This notice is for the real Anglophiles out there. I have just processed a book titled The portrait annual of illustrious and eminent personages of the nineteenth century; with short biographical sketches / by William Jerdan. London : Fisher, Son, & Co., 1839 (State Library of Pennsylvania call number 920.042 J471p). It’s a familiar sort of volume containing engraved portraits and biographical sketches of 2-14 pages each. These all happen to be English earls and barons and dukes and so on.

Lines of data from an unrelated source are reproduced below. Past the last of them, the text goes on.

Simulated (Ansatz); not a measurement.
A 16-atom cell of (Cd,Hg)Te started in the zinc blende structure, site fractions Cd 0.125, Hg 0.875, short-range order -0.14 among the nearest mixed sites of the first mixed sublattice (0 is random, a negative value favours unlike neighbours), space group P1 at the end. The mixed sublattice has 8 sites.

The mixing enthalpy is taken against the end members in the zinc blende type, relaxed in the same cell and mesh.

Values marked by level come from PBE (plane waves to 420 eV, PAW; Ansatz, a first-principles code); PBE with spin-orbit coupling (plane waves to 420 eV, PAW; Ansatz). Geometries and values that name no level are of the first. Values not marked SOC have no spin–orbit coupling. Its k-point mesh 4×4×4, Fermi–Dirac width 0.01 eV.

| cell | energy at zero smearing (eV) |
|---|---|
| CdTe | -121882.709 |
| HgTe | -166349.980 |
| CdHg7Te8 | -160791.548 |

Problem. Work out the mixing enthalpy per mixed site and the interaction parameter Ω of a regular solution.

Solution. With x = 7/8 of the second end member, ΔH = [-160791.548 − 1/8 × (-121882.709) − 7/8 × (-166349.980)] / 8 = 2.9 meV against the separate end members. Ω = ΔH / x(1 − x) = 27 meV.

Well, almost all. Toward the end of the volume – not right at the front?? – there is a portrait and biography of “Amelia Adelaide Louisa Theresa Caroline, of Saxe-Meiningen, Queen of England, etc. etc. etc. etc.”. The sketch begins “We believe there are few positions more difficult than that of a female sovereign of England. She usually arrives a stranger, accustomed to other language and other manners, and is suddenly placed in a most conspicuous and responsible situation, where every movement will have the importance of influence and of example….” This was when they were accustomed to receive queens born elsewhere in Europe.
But that’s not what I found most interesting.
The next portrait and biography is of “The Princess Alexandrina Victoria, etc. etc. etc. etc.”. She would have been about 20 when this volume was published (1839), though her portrait appears to be of a younger girl, which is more appropriate to the 1832 date on the engraving.
What is odd to me about all this is that the Princess became Queen Victoria in 1837 at age 18. Did no one tell the publisher this? Or is our volume a set of bound fascicles that were originally published separately, someone adding the portrait and biography of the Princess there near the end behind a much later title page?
Attractive portrait, by the way; not at all the dour matron of the more familiar golden and diamond jubilee photographs of half a century later.